Interview

A Sense of Touch

Interview by Jo-Anna Kalinowski
Photos shot by Jon Wozencroft

It’s funny when you realise something extremely obvious and it suddenly springs up everywhere. I’d come across Touch, but I’d never realised quite how often or how relevant they apparently were to me. In fact, walking into the Muziekgebouw to meet Touch co-founder Mike Harding ahead of their label showcase hosted by The Rest Is Noise – 9 November at Muziekgebouw aan ‘t IJ – I get an email for an event I’m attending in an art gallery in London two days later with Ryoji Ikeda, a Touch artist. The following night I’m at an event at a church where King Midas Sound host Fennesz, another Touch artist. Two completely different settings and experiences, both of which sum up the sense of Touch.
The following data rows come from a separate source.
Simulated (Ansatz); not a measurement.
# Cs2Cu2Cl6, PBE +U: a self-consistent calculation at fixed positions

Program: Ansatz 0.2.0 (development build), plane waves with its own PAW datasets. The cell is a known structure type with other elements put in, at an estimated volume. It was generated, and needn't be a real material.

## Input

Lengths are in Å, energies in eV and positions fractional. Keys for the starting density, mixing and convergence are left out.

Jon Wozencroft and Mike Harding established Touch within the independent mindset that enveloped the 1980’s, launching it as an audio-visual organisation with an emphasis on art that creates a sensory meeting point. Over the next 30 years, Touch built up a family of artists, like Philip Jeck, Oren Ambarchi and Jóhann Jóhannsson, who have contributed to an ongoing archive including compositions, field recordings and film soundtracks in their own way. Although Mike senses a change in the opportunities for creatives today, it’s evident that the real reason Touch has been able to outlast many of the 80’s record labels that emerged, is motivated by their focus on engaging audiences into an experience rather than keeping you at arm’s length.

“Some people are interested in systems and structures and analysing, and that’s not what it’s about for us. The emotion of it is critical. If you look at all the artists we work with they all pack a powerful emotional punch.”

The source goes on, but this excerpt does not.